General Documentation

Data Science Lifecycle Base Repo

The base project structure was inspired by the following dslp repo. We readapted it to support minimal MLOps principles.

MLOps template guidelines

There exists many different MLOps templates and implementation examples. The main challenge that most of them either follow a structure fined-tune to a reduced set of use cases or they constrain too much the experimentation side. As a rule of thumb, there are two questions that assess the quality of your template.

  1. How easy is it to debug the code when the CD pipeline fails ?
  2. How easy is it to add new functionalities or adapt your code when your environments (stage/prod/…) or use case changes ?

In essence, the first question assess how different is way the data scientist experiments code from the deployment process. The second question ensures that one is not "overfitting" to the use case. Thus, having these two questions in mind, we can try defining a "common denominator" folder structure and process.

Next, we need to acknowledge that there are different levels of MLOps implementation, as for any framework. For instance, lets take the example Scrum. When a team or an organization is moving from an Waterfall approach to Scrum, the change is implemented step wise. It is rarely the case that a team successfully implements all the guidelines at once. On the other hand, it is worth noting that applying only a few principles will not bring the expected benefits. For instance, only doing "standup meetings" and having a "sprints" will not create a successful scrum team. Hence, we see that there are different levels when it comes to applying a new framework but it is necessary to define the minimum principles to follow to create value and what we strive to, i.e the entire framework implementation, to integrate change (question 2)

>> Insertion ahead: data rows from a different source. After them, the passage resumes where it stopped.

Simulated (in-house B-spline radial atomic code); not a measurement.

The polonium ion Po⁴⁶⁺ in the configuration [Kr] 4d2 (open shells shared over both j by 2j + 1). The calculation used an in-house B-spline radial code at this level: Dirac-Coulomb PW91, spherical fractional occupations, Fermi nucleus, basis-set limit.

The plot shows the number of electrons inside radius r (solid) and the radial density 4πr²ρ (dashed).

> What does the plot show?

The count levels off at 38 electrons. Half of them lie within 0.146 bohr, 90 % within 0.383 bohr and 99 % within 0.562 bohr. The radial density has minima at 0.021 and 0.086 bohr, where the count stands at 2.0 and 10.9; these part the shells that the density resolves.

Here is an example of a set of minimum (Level 1) MLOps requirements and the full (level 3,4,…) requirements

Aspects Minimum Requirement Full Requirement
Environment dev: for experimentation and coding
prod (or stage or whatever you fancy): the environment hosting the whole solution
dev/stage/prod and others if required
     
Code CD integration pipeline for automated training pipeline and scoring service CI pipeline on Master branch (or other branch)
CD pipeline for integration of all parts: training,
     
Data Raw data are centralised and updated automatically Data validation
Data drifts detection
Feature store for reusability
     
Model Model performance logged during training Automated model validation against holdout set
trigger for automated training
scored data and results logged
A/B Testing

This template will provide the basic elements to quickly setup a minimal MLOps processes so that the team can move quickly from the basic level to the most advance MLops infrastructure

Azure Machine Learning

Azure machine learning provides a lot of different APIs and tools to create an optimal MLOps infrastructure. We will review the different tools and provide some recommendation on how to best leverage the latter. We will focus review managing data, training and scoring process and review which credentials are required to access the resources

Training in Azure

It is important to understand how training is performed in azure. In essence, one writes normal core machine learning scripts like train.py, score.py, etc and another set of separate scripts that will perform environment configuration and execute the core scripts on a remote machine, as for instance a VM or AKS cluster as explained here. One can choose to either use python scripts (or R) to execute the remote run or Azure CLI. We do not recommend the later as it constrains too much the experimentation (question 1).

For simplicity, I will call the set of core script "Core Scripts", that you can find in the src folder, and the other set "Ops Scripts", saved in the operation folder as they handle the operation. Why is this distinction so important ? Azure has different ways for handling credentials and each set of scripts use different approaches to handle access to the workspace and datasets. We discuss this point in the next section.

Workspace/Secrets

The central piece of Azure ML is the Workspace. Every process is executed or linked to it Workspace, as for instance when retrieving datasets, uploading models to the registry, running automl, etc. There are 3 main way to retrieves the values:

  1. The most straight forward is through the azure portal. You can download the config.json from your aml resource page. This method is used for Core and Ops scripts when developing on the local machine.
  2. Through the run object. This is used in Core Scripts to access the workspace when run on a remote compute. An example can be found here.
run = Run.get_context() 
ws = run.experiment.workspace
  1. Through a service principal stored as environment variable. This method is used in devops pipelines when performing integration. To generate and use service principals follow this link

In the src and operation/execution folder, one can find the utils.py scripts that shows how the credentials are retrieved.

Now that we know how to get the workspace credentials we can show how to train a model, handle the data, and define a scoring script.

Variable Handling

!DO NOT ADD ANY SECRETS OR KEYS IN CONFIGURATION FILES!

There are many constants and variables to handle in a data science project, as for instance the datasets name, the model name, model variables, etc. It is important to distinguish between configuration variables and environment variables. Indeed, environment variables only depend on the environment in which a script is run, i.e dev/stage/prod (or whatever the convention). Hence, we recommend to understand what needs to be stored in a config/settings file and what should come from the os environment. It is not necessary to define a specific .ENV files as the variables will be added in the CI/CD pipelines in Azure DevOps (or whatever DevOps tool one uses). When developing in dev, we can simply use the default function os.getenv('ENV_VARIABLE', 'your-dev-env-variable').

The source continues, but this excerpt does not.